Is there ever a situation when ASM just isn't low-level enough? After all, assembler still has to be assembled. Has anyone ever written a program in binary? I'm just wondering if there's ever a theoretical reason why doing so might be practical or even if it's possible on modern computers.
It used to be not too uncommon to go from binary to assembler to understand a dump.
But not using assembler? I can't think of any reason. Assembler is already programming the bare metal. It's only benefit is to enable the use of labels such as "add" for the actual (binary) instruction. etc.
Historical reason: You are running a machine that requires its boot code to be toggled in on the front panel. (And yes, this was done. Regularly in the first couple of generation of machines.)
Not-what-you-were-looking-for modern reason: When you are writing an assembler you have to figure out the process.
You got it — if no [dis]assembler is available. I've been in firmware hacking situations where I spent enough time looking at raw PowerPC instruction streams to be able to recognize and hand-assemble a few kinds of instructions. (I ended up porting a disassembler: http://homepage.mac.com/potswa/source/DisDave.sit, if you can manage to install it.)
Some ISAs are much simpler than others. RISCs follow simple formats and it's easy to orient yourself because instructions are typically the same length and aligned to word boundaries. x86-64, on the other hand, is full of variable-length encodings and prefix codes.
In FPGA projects or when custom circuitry is involved, it is very common to devise some kind of instruction stream and hand-encode it in binary.

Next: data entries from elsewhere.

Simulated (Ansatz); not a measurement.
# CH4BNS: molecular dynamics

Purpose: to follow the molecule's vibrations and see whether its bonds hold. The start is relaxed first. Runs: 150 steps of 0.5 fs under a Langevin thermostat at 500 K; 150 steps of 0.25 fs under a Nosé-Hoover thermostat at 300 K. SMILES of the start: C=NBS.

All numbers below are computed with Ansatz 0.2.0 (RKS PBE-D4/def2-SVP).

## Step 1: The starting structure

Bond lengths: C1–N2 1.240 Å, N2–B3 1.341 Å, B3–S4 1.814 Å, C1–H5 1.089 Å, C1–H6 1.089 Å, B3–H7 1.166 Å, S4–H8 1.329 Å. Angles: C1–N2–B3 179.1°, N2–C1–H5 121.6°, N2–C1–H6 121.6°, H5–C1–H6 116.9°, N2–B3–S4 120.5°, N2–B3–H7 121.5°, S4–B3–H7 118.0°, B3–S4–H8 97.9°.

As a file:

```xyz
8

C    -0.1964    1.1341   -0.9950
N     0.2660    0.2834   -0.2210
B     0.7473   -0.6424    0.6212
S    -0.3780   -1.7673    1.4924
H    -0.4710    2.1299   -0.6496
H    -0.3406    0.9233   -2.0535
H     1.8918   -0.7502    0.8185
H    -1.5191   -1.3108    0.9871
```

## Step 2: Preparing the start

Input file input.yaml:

In a post apocalyptic world where all keyboards and monitors have been destroyed and the only way to program tetris into your computer is through toggles on your front-panel, yes.
But seriously why would anyone want to do such a thing?
Edit: obviously there are people out there designing processors that have to program in binary, until they can get an assembler running on their processors, but they are a very small group of people.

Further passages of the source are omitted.